24 March 2015

The new National Court Framework takes effect

This article was written by Justin McDonnell, Peta Stevenson and Neal Bedford.

Chief Justice Allsop is implementing significant case management reforms of the Federal Court, which are intended to develop the confidence of the profession and the community, particularly in areas requiring a degree of specialised skill and knowledge. The centrepiece of the reforms is the establishment of a number of specialist practice areas within the Court, which are designed to facilitate a more tailored approach to case management.

While class action litigation is often seen as a specialist area of practice, there is no specific sub-area for class actions. The question of classification will be determined by the substantive area of law to be determined by the action, as decided by the new National Practice Area (NPA) Registrar. While it can be expected that many will fall within the Commercial and Corporations practice area (which is already covered by a new Interim Practice Note), some class actions such as public malfeasance or event-related actions will not. As such, a broad range of judges will continue to be involved in the development of class action practice.

What is happening?

Justice Allsop of the Federal Court has been conducting a series of practitioner forums around the country to introduce the National Court Framework (NCF) to be implemented by the Federal Court and guidance on the recently introduced Commercial and Corporations NPA.

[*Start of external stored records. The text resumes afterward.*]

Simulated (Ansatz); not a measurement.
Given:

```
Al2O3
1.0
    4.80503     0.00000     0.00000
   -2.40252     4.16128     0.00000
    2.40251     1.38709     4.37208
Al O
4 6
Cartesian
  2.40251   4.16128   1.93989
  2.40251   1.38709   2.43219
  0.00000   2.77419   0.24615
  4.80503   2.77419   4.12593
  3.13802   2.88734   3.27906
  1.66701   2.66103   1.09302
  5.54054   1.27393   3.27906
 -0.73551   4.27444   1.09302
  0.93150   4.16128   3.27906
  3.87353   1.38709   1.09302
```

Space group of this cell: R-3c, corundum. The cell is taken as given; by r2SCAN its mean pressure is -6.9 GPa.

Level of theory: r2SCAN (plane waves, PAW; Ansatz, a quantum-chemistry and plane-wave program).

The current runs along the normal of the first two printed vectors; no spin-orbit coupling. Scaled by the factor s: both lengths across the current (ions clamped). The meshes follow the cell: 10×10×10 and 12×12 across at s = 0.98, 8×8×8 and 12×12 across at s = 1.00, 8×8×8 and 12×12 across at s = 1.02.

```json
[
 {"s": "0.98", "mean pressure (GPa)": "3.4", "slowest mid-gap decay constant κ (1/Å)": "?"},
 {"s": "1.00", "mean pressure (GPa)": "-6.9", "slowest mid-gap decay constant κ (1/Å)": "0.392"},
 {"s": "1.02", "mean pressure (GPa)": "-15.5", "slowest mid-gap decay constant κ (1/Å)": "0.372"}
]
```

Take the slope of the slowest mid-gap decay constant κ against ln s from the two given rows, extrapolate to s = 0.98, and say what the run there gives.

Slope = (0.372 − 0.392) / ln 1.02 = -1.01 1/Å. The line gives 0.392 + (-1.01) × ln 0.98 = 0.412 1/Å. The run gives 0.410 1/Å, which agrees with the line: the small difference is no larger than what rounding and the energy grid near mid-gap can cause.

With ever changing technology, the introduction of electronic court files and the need for more specialised expertise in subject areas, the Federal Court has begun a process to reinvigorate its case management processes.  The NCF has been designed and is being implemented by the Federal Court with the aims to:

  • organise and manage nationally the whole of the Court’s work by reference to the subject matter areas of the Court’s work;
  • organise the Court’s resources to meet the demands of the broad range of work done by the Court;
  • develop the confidence of the profession and the community, particularly in areas requiring a degree of specialised skill and knowledge; and
  • broaden the base of judicial knowledge and experience in the Court.

The process will involve a restructure of the court process for the allocation of cases to particular NPAs, each with bespoke practice notes to guide the Court and the profession through litigation in those practice areas. The changes are not intended to lead to a scrapping of the current docket system, but attempt a more efficient and structured system of allocation. Chief Justice Allsop noted that the new changes will allow for a tailored approach to accommodate different classes of cases and better case management.

Commercial and Corporations the initial focus

The first part of the NCF rollout is the Commercial and Corporations NPA, which commenced on 16 February 2015. It is expected that this practice area will account for 40% of all cases handled by the Court.

With the NCF aimed at providing consistency across the courts nationally, the Commercial and Corporations NPA will have a dedicated group of Judges with expertise in the Commercial and Corporations NPA who will be allocated Commercial and Corporations matters.  A comprehensive list of all Commercial and Corporations NPA Judges Nationally and in each Registry is available on the Court's website here. As an example, there are 20 Judges listed in the primary sub area of Commercial Contracts, Banking, Finance and Insurance.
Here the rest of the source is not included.